Usage of the term "variable rate" (W2&Q2)
We understand your concern regarding the use of the term "variable-rate model." To clarify, our model allows for flexibility in bitrate selection, but rather than offering truly continuous bitrate variability, it provides a set of discrete bitrate options based on the multi-layer coding structure. Specifically, the model uses a 6-layer structure that corresponds to different quality/detail levels, and within each layer, we adjust the QP parameters (ranging from 1 to 25) during the compression phase to allow for fine-grained bitrate variation. This enables flexible bitrate choices across these fixed levels, effectively offering a 6x25 range of possible bitrates.
We agree that "variable-rate" may imply continuous bitrate variability, which is not the case here. Therefore, we will revise the terminology in the paper to "multiple bitrate" to more accurately describe the nature of the model’s bitrate flexibility.
Progressive Rendering Details (W3)
We appreciate your concern regarding the details of progressive rendering. Our process begins with the base layer (=1), which contains essential scene information. As additional layers are progressively decoded, we merge them with the previously decoded layers to refine the visual quality. Specifically, each layer adds extra detail, and only a small amount of additional data (Gaussians) is needed for the next layer (+1), enhancing the rendering quality.
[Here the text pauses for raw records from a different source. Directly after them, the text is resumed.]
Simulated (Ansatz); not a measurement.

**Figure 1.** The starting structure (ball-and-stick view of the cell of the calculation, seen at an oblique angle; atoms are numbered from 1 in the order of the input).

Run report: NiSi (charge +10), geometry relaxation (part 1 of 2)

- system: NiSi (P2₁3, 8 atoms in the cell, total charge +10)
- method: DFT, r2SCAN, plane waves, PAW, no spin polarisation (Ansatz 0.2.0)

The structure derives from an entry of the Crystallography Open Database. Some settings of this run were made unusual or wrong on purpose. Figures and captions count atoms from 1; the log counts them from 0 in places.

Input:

By dynamically adjusting the level of detail based on computational and bandwidth resources, we maintain a balance between quality and efficiency. This approach enables scalable, high-fidelity visualization while ensuring real-time performance within resource constraints. We will expand on these details in Subsection 3.1 of the revised manuscript, particularly on how layers are combined and rendered.
interp(·) (W4)
In our work, interp(·) refers to the hash grid interpolation operation, which is used to map points in the hash grid to corresponding values during the encoding process. We will include this definition in the revised manuscript.
Single-layer and multi-layer coding results (W5&Q3)
We have conducted experiments comparing single-layer coding with our 4DGCPro (multi-layer coding) on our dataset. Our results show that 4DGCPro achieves comparable RD performance to single-layer coding, with only a slight difference in quality (29.47dB at 1.31MB vs. 29.50dB at 1.27MB). This is primarily due to our compact hierarchical Gaussian representation, which effectively reduces redundancy both between layers and across frames. In particular, we apply a residual learning-based representation to model the residuals between layers and across frames, ensuring that each layer captures unique, non-redundant information. This minimizes the redundant information that typically arises in multi-layer coding, thus maintaining high compression efficiency.
Additionally, we introduce layer-wise RD supervision to refine the optimization process, ensuring that each layer contributes optimally to the overall representation. As a result, despite the typical trade-offs associated with multi-layer coding, our approach significantly reduces redundancy and maintains high efficiency, achieving performance similar to single-layer encoding.
We will include these detailed comparisons and further explanations on compression efficiency in the revised manuscript to provide a clearer understanding of the trade-offs involved.
| PSNR/dB | Size/MB | |
|---|---|---|
| Single-layer | 29.50 | 1.27 |
| Multi-layer | 29.47 | 1.31 |
Experimental setup (W6)
Thank you for your suggestion. The details of our experimental setup, including the hardware and platform used, are provided in Line 264 and Lines 533-534. We will ensure that these details are more clearly highlighted in the revised manuscript.
H.264 configuration (W7&Q4)
We thank the reviewer for pointing this out. The H.264 encoder was configured using the x264 library with the following settings: I/P-frames only (no B-frames), 3 reference frames, color space in YUV4:4:4, and preset set to "medium." We will include these details in the main paper to ensure reproducibility.
[1] V³: Viewing Volumetric Videos on Mobiles via Streamable 2D Dynamic Gaussians, SIGGRAPH Asia 2024
Thank you for your detailed response. As all of my concerns have been addressed, I will update my rating in consideration of this rebuttal.
Dear Reviewer LFeZ,
Thank you again for your valuable and constructive feedback. We noticed that according to this year’s reviewer policy, the score should be invisible to us once updated. Since it is still visible, we kindly bring this to your attention in case any further steps were missed.
We appreciate your intention to raise the score and will carefully incorporate your suggestions into the final revision.
Best regards,
The authors of submission #5849
Dear Reviewers,
Thank you once again for your detailed comments and suggestions. As the rebuttal period is nearing its end, we would greatly appreciate your feedback on whether our responses have addressed your concerns. If our responses and experiments have adequately addressed your points, we would be grateful if you might consider updating your evaluation based on our revisions. We are also happy to engage in further discussions if needed.
Best regards,
The paper received unanimously positive reviews after the rebuttal. While there were originally some concerns regarding experiments, novelty, and presentation, the authors provided extensive experiments and addressed most of the concerns (good job!). The AC agrees with the reviewers and recommmends acceptance. The AC strongly urge the authors to revise the final paper based on the comments from the rebuttal stage.